This project contains an example bash script that shows how Helix components could be monitored from a Nagios server. The plugin currently checks:
- if the P4D server is responding.
- if the P4D server license is about to expire.
- if the P4D disk space is low.
- if the number of running P4D processes is excessive.
- if replication is running (replica server only).
The return states are configurable so could be customised for other monitoring solutions as needed:
STATE_OK=0
STATE_WARNING=1
STATE_CRITICAL=2
check_helix_p4d_health
Usage:
check_helix_p4d_health -p <p4port> [options] [tests]
options: [-u <p4-user>] [-T <p4-ticket-file-name>] [-P <p4-password>]
[-t <p4trust-file>] [--tips] [--comment] [--version] [--help]
tests: [--all]
[--remoteonly]
[--licensecheck] [--licthreshold <expire-days-threshold>]
[--pidcheck] [--pidthreshold <running-p4-pid-threshold>]

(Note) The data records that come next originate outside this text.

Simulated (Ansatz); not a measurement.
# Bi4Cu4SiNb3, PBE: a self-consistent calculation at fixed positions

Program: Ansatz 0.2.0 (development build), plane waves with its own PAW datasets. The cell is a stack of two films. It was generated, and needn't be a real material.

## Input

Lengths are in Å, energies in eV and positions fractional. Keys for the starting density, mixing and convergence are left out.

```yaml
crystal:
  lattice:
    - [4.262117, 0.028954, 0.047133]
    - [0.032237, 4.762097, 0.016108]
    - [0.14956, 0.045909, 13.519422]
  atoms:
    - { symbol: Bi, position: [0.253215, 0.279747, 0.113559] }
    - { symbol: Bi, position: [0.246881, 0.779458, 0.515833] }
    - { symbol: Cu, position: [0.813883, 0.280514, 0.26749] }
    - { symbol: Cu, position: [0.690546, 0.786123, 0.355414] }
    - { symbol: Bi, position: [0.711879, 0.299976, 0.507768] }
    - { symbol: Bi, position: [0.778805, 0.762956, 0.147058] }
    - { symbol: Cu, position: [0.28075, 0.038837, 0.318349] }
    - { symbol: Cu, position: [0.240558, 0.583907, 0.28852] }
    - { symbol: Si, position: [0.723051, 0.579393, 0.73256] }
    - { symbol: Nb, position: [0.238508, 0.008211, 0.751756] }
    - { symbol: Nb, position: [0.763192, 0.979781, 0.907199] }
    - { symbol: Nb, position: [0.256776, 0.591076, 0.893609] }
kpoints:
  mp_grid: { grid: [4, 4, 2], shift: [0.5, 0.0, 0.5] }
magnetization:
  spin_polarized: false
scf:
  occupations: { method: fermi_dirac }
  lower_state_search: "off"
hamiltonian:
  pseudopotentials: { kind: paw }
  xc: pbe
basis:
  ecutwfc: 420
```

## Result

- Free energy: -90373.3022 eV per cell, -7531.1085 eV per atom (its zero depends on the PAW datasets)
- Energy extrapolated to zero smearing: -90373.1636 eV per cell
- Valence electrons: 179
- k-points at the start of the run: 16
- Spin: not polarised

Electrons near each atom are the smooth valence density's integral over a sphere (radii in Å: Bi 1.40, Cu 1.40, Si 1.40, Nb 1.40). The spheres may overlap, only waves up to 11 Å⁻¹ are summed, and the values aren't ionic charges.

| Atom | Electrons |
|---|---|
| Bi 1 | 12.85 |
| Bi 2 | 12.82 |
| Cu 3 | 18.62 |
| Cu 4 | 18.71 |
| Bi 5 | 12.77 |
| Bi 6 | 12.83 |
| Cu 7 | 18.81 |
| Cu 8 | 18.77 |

[--p4monitorcheck] [--monthreshold <p4-processes-threshold>]
[--p4diskcheck] [--diskthreshold <disk-used-threshold>]
[--p4repcheck]
dependencies: The plugin relies on 'p4' being installed on the
machine executing the plugin.
Nagios plugins are required to only output one line of text. The '--tips'
flag can be used to display full error/status output and a helpful tip
to help find the cause or solve the problem.
The '-u' flag specifies the P4D user name. This user must be an 'operator'
user or must have 'super' access to the P4D server
The '-p' flag specifies the P4D hostname and port in the
format 'hostname:port'.
The '-t' flag specifies the location of the P4TRUST file for SSL
connections.
The '-T' flag specifies the location of the tickets file.
The '-P' flag explicitly sets the password to use. Note this may not be
secure and the use of 'p4 login' and a tickets file ('-T') on the server
provides better security.
If no tests are specified then only the P4D server online test is run.
Multiple test arguments can be supplied. Thresholds can be supplied
with specific tests or when using '--all' or '--remoteonly'.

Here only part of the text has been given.